The Department of Cultural Studies invites you to the
8th Kamau Brathwaite Lecture in Cultural Studies entitled
"Bridges of Sound: Travelling with Kamau Brathwaite" - An Intergenerational conversation featuring Professor Emeritus Gordon Rohlehr, The University of the West Indies, St. Augustine Campus; and Dr. Christian Campbell, Trinidadian-Bahamian poet, essayist, scholar and cultural critic.
Gordon Rohlehr (born 20 February 1942) is a Guyana-born scholar and critic of West Indian literature, who is noted for his study of popular culture in the Caribbean, including oral poetry, calypso and cricket. He pioneered the academic and intellectual study of Calypso, tracing its history over several centuries, writing a landmark work entitled Calypso and Society in Pre-Independence Trinidad (1989), and is considered the world's leading authority on its development. His publications include:
Pathfinder: Black Awakening in “The Arrivants” of Edward Kamau Brathwaite (Tunapuna: College Press, 1981);
Cultural Resistance and the Guyana State (Casa de las Américas, 1984);
Calypso and Society in Pre-Independence Trinidad (Port of Spain, 1990);
My Strangled City and Other Essays (Longman Trinidad, 1992);
The Shape of That Hurt and Other Essays (Longman Trinidad, 1992);
A Scuffling of Islands: Essays on Calypso (Lexicon Trinidad Ltd, 2004);
Transgression, Transition, Transformation: Essays in Caribbean Culture (Lexicon, 2007); and
Ancestories: Readings of Kamau Brathwaite’s “Ancestors” (Trinidad: Lexicon, 2010) and
My Whole Life is Calypso: Essays on Sparrow (2015).

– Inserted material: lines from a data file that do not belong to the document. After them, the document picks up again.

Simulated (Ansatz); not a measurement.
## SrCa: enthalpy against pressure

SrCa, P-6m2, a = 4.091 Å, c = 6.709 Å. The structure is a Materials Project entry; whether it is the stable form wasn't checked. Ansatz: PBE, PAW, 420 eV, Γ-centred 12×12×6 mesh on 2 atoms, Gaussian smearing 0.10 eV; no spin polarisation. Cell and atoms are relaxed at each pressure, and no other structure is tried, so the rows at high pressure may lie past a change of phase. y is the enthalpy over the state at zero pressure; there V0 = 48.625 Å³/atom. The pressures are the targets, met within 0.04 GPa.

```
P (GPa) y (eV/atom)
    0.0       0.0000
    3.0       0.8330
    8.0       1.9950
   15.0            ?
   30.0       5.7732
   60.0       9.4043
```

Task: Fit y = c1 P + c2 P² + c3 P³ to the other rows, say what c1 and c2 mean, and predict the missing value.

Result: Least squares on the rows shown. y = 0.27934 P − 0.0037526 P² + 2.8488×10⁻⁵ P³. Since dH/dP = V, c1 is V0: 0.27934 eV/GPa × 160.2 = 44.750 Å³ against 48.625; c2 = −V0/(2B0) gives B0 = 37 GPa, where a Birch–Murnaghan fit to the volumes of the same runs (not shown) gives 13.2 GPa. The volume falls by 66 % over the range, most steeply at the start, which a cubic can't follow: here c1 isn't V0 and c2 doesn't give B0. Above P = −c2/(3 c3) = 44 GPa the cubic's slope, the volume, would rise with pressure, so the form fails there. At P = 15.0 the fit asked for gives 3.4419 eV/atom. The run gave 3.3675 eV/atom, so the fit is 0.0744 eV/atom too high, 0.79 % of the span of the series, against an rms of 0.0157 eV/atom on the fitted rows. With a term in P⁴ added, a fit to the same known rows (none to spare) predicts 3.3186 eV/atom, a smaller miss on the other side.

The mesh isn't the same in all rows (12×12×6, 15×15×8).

Christian Campbell is a Trinidadian Bahamian poet, essayist and scholar. He is the author of the acclaimed poetry collection
Running the Dusk (2010), which won the UK’s Aldeburgh Prize and was a finalist for the Forward Prize for the Best First Collection and the Cave Canem Prize among other awards.
Running the Dusk was translated into Spanish by Aida Bahr and published in Cuba as Correr el Crepúsculo (2015). Campbell studied at Balliol College, Oxford as a Rhodes Scholar and his work has been featured and reviewed in The New York Times, The Guardian, Small Axe, The Financial Times and elsewhere. He has received awards and fellowships from the Lannan Foundation, Arvon Foundation, Ford Foundation, Fine Arts Work Center, Bread Loaf Writers Conference and elsewhere, and delivered the annual Derek Walcott Lecture for the Nobel Laureate Festival in St. Lucia. He has contributed to books on visual artists for major exhibits on both sides of the Atlantic and won the Art Writing Award from the Ontario Association of Art Galleries for his work on Jean-Michel Basquiat.